'Little Women' Finds New Life at Next Step Theatre Festival with Bold, Intimate Adaptation by Klara Eales
Playwright, Actor, Producer

What happens when you hand Louisa May Alcott’s Little Women to a young South African writer, give her two months, and tell her to make it personal? You get a striking new stage adaptation by Klara Eales, premiering this May at the Next Step Theatre Festival, where the March sisters are reimagined through a lens of fierce vulnerability, creative grit, and sisterly devotion.
“Little Women is about the in-between,” says Eales, who serves as playwright, actor, and producer. “The word women implies expectation. Little still clings to freedom. That tension—that moment before you become who the world expects you to be—is where I found Jo, and where I found myself.”
The production, brought to life by Are We In Love Productions and directed by Delia Mullen, features Eales in the role of Jo March, alongside Hannah Doherty (Amy), Shira Behore (Meg), and Sofia Insley (Beth). Staged at The Gural Theatre, this adaptation stays faithful to the heart of Alcott’s novel while embracing the rawness of growing up in a world of contradictions.
“We wrestle with ambition, grief, love, and identity—and it’s in that wrestle that we learn who we are,” says Eales.

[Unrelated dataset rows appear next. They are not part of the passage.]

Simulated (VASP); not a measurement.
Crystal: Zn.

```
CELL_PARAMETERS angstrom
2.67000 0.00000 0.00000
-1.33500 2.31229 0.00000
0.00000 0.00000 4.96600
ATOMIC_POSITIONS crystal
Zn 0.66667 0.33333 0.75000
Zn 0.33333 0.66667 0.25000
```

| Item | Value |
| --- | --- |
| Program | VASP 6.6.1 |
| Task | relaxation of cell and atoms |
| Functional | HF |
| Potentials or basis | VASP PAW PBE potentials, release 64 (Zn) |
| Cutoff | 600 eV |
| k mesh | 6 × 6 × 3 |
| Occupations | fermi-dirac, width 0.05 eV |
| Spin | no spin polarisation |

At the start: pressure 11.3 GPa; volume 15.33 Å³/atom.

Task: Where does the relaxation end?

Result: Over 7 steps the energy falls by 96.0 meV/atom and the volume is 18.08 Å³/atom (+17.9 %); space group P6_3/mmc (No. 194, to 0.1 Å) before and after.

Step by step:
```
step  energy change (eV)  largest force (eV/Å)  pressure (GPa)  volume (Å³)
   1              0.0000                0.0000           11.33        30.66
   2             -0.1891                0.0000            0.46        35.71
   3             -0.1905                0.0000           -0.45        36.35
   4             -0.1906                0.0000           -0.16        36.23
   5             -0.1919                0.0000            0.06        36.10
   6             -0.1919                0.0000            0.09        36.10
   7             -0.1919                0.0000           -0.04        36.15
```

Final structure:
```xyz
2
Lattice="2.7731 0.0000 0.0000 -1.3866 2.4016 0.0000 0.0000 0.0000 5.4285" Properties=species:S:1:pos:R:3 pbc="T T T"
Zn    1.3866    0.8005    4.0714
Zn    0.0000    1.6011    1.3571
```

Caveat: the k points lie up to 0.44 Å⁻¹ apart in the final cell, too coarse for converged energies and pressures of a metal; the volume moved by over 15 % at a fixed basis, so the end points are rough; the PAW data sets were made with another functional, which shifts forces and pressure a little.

This latest venture comes on the heels of the company’s Off-Broadway debut with Brilliant Traces, and true to their scrappy, fearless ethos, they took on Little Women with only two months of lead time—one to write, one to rehearse. “We had no plan,” Eales admits. “Just a feeling. I said Little Women, and Hannah just said ‘yes.’ That was it.”
Doherty, Eales’ producing partner, is known for her unshakeable belief in doing more with less—and for her creative obsessions. “For Brilliant Traces, she fixated on an oven. This time, it was a violinist. I thought she was crazy both times. I was wrong both times.”
At its core, this production is about more than just retelling a classic. It’s a tribute to all the “little women”—past, present, real, fictional—who dream too big, feel too deeply, and love too fiercely.
“I hope audiences leave with joy,” says Eales. “And maybe a little more grace for their younger selves.”